Hi,

I am sure sg is wrong either with my Drupal setup, or my mysql but after importing 250 000 nodes and 2 500 000 terms (around 200 000 terms are hierarchical) my site is just loading for minutes on a single page view.

I tried creating aliases with pathaut which worked fine for just a couple of hundred nodes, but now it is terrible.

Here are the details, if any of you have any ideas I would truly appreciate it.

693012.88 0 node_pathauto_bulkupdate SELECT nid, type, title, uid, created, src, dst, vid FROM drupal_node LEFT JOIN drupal_url_alias ON CONCAT('node/', nid) = src WHERE src IS NULL AND (type = 'forum' OR type = 'image' OR type = 'panel' OR type = 'bio' OR type = 'page' OR type = 'story' OR type = 'uprofile' OR type = 'video_embed' OR type = 'video_upload' OR type = 'video_upload_mm' OR type = 'video_upload_op' OR type = 'video_upload_youtube') LIMIT 0, 50

node table has 250 000 entries
url_alias has 30 000 entries
term data has 405 000 entries
term hierarchy 405 000 entries
term node 2 045 401 (a lot of terms are part of freetagging hence one node can have up to 10-15 terms)

cheers,
G

Comments

giorgio79’s picture

I just tested the bulk update for categories (terms) is very fast, only node update is suspicious

greggles’s picture

Status: Active » Postponed (maintainer needs more info)

What do you hope can be achieved as a result of this problem report?

The queries aren't optimal for large sites, but those large sites are somewhat rare and therefore not a priority. There is advice on how to handle this in the handbooks: http://drupal.org/node/236304

I do recommend that as long as you are running that really long query you also increase the number of objects to alias per bulk generate to a much higher number like a few hundred or a few thousand.

giorgio79’s picture

Hi Greg,

My first objective was to try to get some advice from people who have been there. When I joined Drupal the case studies pitched big companies like MTV, Sony BMG, TeamSugar etc etc that use Drupal, and when I saw that I said, hey, those are massive sites... Although I am starting to think those sites are not out of box either... So I hope people around here have encountered sg like my situation.

Thanks for the link on the cron setup, my concern though is more related to speed. It takes like 20 minutes to url alias 1000 nodes. It took 5 seconds, when I had a couple hundred nodes, which is the speed I would like to get back :)

I did spend this afternoon with investigation and it seems to boil down to all the taxonomy queries that need to be made, as it seems Drupal is not really suited to a hierarchy with five levels like mine, and a couple of hundred thousand of terms.

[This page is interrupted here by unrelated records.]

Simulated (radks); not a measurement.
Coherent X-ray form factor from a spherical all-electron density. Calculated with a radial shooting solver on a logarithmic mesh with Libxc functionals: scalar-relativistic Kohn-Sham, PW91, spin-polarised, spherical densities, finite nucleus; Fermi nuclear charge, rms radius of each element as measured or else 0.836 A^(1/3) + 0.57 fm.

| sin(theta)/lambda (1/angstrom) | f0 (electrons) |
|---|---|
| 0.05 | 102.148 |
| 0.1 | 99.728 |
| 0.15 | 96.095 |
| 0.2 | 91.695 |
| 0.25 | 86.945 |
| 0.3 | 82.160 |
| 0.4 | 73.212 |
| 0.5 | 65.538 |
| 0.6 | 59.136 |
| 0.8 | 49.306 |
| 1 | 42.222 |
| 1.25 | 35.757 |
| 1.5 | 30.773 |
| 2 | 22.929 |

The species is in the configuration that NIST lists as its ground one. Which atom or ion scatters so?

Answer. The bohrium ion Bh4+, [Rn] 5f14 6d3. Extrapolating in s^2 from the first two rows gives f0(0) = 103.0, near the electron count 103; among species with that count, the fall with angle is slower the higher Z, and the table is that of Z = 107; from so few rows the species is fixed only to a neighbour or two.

Anyway, I am kind of halfway solving my issue, and I will post my case study when done :D

Thanks for responding though...

Hopefully someone who has been there will find this post anyway and give some sound advice ;) Or who knows, it may be that there are a lot of us, and then we will chip in for some development fund ;)

Cheers,
G

greggles’s picture

Well, it is possible to run really big sites on Drupal (like those you mentioned) but they require more hardware/work/etc. than just running a typical blog site on a shared host.

Also, the very nature of Bulk Generate is that it is not a "normal" operation. It is something that is done during a massive import or when you need to change a lot of aliases. So....not many people are interested in working hard to opimize it because they only use it infrequently.

If you can find any ways to improve the speed that would be great, but otherwise it will just remain a slow operation that is only painful infrequently...

giorgio79’s picture

Greg, one question regarding:

pathauto_node.inc in the function node_pathauto_bulkupdate() function I see this query:

$query = "SELECT nid, type, title, uid, created, src, dst, vid FROM {node} LEFT JOIN {url_alias} ON CONCAT('node/', nid) = src WHERE src IS NULL ". $type_where;

I replaced the query with this, but it is still slow, not sure where the bottleneck is, will try poking around some more...

$query = "SELECT nid FROM {node} WHERE NOT EXISTS (SELECT src FROM {url_alias} WHERE CONCAT('node/', nid) = src)";

greggles’s picture

Well, different folks have done work to try to fix this before ;)

Here is investigation related to "NOT EXISTS" and a subquery: http://drupal.org/node/212327#comment-722133

greggles’s picture

Status: Postponed (maintainer needs more info) » Fixed
Anonymous’s picture

Status: Fixed » Closed (fixed)

Automatically closed -- issue fixed for two weeks with no activity.